As fighting in Aleppo province intensifies, today Human Rights Watch accused Turkish guards of opening fire on Syrian refugees as they approached the country's border wall with Syria.
Gerry Simpson, senior refugee researcher at Human Rights Watch, said: 'As civilians flee ISIS terrorists, Turkey is responding with live ammunition instead of compassion.
'The whole world is talking about fighting ISIS, and yet those most at risk of becoming victims of its horrific abuses are trapped on the wrong side of a concrete wall.'
On March 31 2016 The Time reported that Sixteen migrants, including three children, were killed by Turkey guards as they crossed into Turkey over the past four months.

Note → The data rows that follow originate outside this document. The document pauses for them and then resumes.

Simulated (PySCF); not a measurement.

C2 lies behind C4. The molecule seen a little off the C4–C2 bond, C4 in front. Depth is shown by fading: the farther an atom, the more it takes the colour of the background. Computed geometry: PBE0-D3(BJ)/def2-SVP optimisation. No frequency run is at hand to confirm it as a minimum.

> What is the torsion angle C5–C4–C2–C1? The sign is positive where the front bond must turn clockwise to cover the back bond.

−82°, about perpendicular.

According to The Times report Syrian smuggler living in Turkey said that the true number was higher.
A refugee told the organization how 2,000 people were forced from a camp after it was overrun by ISIS terrorists. They said: 'As we approached the border wall we saw Turkish soldiers on a hill behind the wall and they just started shooting at us.
"'They shot at our feet and everyone just turned round and ran in all directions. 'I took my family and we walked to another [refugee] camp nearby, called al-Rayan. We’re afraid now because ISIS is close to this camp too. But where can we go?'"
Fighting in Aleppo are heaviest around Handarat, a hilly area that lies along a route leading north out of opposition-held parts of the city.
London based Observatory head Rami Abdel Rahman said Syrian Army forces, backed by Russian and Syrian planes, were seeking to cut off that road and 'completely besiege' eastern neighborhoods, Daily Mail Reports.
The official said the UN was planning several aid deliveries to Afrin and Azaz - two flashpoint areas in the province - in the coming days.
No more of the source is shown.